The EU Commission Vice President, and Commissioner for the European Way of Life, Margaritis Schinas, spoke to Ekathimerini about migration along the Balkan route in early November. In that interview, Schinas acknowledged that Greece had received more money from Europe than any other member state in order to handle migration. He praised the building of new reception facilities which have been built "with funding from the community budget," and concluded that the EU Commission was "basically together with Greece in its management [of migration]."

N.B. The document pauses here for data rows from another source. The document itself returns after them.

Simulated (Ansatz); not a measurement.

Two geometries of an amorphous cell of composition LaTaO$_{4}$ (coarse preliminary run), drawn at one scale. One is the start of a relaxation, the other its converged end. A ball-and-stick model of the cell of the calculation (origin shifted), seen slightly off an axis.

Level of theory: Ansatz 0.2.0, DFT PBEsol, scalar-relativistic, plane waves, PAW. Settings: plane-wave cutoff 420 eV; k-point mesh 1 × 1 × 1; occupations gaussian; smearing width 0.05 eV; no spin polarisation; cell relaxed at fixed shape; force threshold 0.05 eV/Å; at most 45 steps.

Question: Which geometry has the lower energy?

Later on Wednesday, Mitarachi posted a picture of his visit to the migrant reception center at Eleonas which is in the process of being closed down. According to a translation of his tweet from Google, he said "We said it, we did it! The structure of Eleonas was closed as the asylum seekers were removed smoothly, [only] the huts remain. The structure in September 2020 had 2,451 people, today, only 57. We are returning the space to the Athenians, as we had promised."
Arrivals in Greece
According to figures from the UN refugee agency UNHCR, last updated on November 27, 15,872 migrants have arrived in Greece since the beginning of the year. The majority of them, just over 10,000, arrived by sea, and about a third of them arrived by land, over the border between Turkey and Greece which runs largely along the Evros river.
According to UN figures, the majority of migrants arriving declared themselves Palestinian (18.1%), closely followed by Afghan nationals (16%) and nationals from Somalia (15.4%). After that came nationals from Syria (9.7%) and Sierra Leone 8.6%).
Also according to UNHCR’s mid-year data, as of June 30, 2022, Greece had 147,420 registered refugees on its territory, 22,117 asylum seekers and 3,645 "others of concern." Of those granted refugee status in the country, the majority came from Syria, followed by nationals from Afghanistan and Ukraine. In terms of asylum seekers, the majority of those waiting for their cases to be decided were Afghan, followed by nationals from Bangladesh and Pakistan.